Tyson’s long series of tests—622 shots in seven years—identified not only the repercussions of bullet-ignited fires in the fuel tanks, engine nacelles, and dry bays but also a weakness on the horizontal stabilator’s attach points. All the components were redesigned, and Tyson shows me a video of the results. Christine is mounted on the test pad and air is flowing around her at several hundred miles an hour; bullets punch through the airplane; fires flare in the racing wind, then miraculously disappear. Cameras mounted inside the wings and fuel tanks show blackness, roaring fire, and then blackness again—all in half a second.

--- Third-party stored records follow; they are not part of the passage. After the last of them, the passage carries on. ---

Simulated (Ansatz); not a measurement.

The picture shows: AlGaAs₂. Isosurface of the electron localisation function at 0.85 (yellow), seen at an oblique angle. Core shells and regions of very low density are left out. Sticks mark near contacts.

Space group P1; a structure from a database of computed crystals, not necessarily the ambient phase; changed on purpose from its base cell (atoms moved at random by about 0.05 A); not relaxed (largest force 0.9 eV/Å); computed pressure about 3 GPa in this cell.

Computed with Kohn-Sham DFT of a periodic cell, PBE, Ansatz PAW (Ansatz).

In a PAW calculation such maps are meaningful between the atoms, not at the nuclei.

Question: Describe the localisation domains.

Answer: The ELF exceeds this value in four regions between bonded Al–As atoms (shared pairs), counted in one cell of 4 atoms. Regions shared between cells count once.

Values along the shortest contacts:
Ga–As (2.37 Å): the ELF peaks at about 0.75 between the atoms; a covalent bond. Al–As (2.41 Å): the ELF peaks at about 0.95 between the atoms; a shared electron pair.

Between the Super Hornet and a Vietnam-era F-4 Phantom, there is no comparison: A Super Hornet has self-sealing polyurethane fuel tanks located away from ignition sources; short, self-sealing feed lines; redundant fuel pumps; wing tanks lined with open-cell foam; fire extinguishing systems in its dry bays; fire walls between the engine and the auxiliary power unit; redundant flight control computers with four separated electrical signal lines to actuators; and redundant, independent, and separated hydraulic power systems. Despite being 25 percent larger than the earlier F/A-18 Hornet, the Super Hornet’s vulnerable area is the same. Says Tyson: “The F/A-18E/F is the most thoroughly tested and aggressively protected tactical aircraft in the U.S. inventory.”
Yet only 34 of the 622 shots in the Super Hornet survivability test program were shot at a genuine Super Hornet, and even then, the aircraft was never loaded with the munitions it would carry to battle. This testing history highlights an important part of the legislation requiring live-fire testing: The 1986 Live Fire Test Law allows a waiver from realistic, full-up, systems-level testing if it would be “unreasonably expensive and impractical.” Had E/F hardware been used exclusively, according to live-fire test engineers, the tests would have cost several millions more than the $60-million-plus spent on the program, which, they say, met the ultimate goal—understanding the vulnerability of the aircraft’s various systems.
“In order to be granted a waiver,” notes Tim Horton, the head of the Survivability Division at China Lake, “the service, the defense department, and Congress must first approve a comprehensive alternative to a full-up test program that ensures the system will be tested adequately to meet both the spirit and intent of the law. In the case of the F/A-18E/F, a waiver was approved at all levels.”
But to Jim O’Bryon, the waiver process is a loophole, through which every aircraft program has been slipped since passage of the law. “What you want to learn in live fire is what you’d learn on the first day of combat,” says O’Bryon, “but the services hold that if they test all the pieces and use modeling and simulation, that means they’ve tested it all. But it’s not true. Not a single model based on physics exists today that can predict the effect of fire, the number-one killer. And you can’t do user casualty estimates from doing component testing. Can you predict how a car is going to react in a crash by testing the bumper alone? You have to test the whole thing.”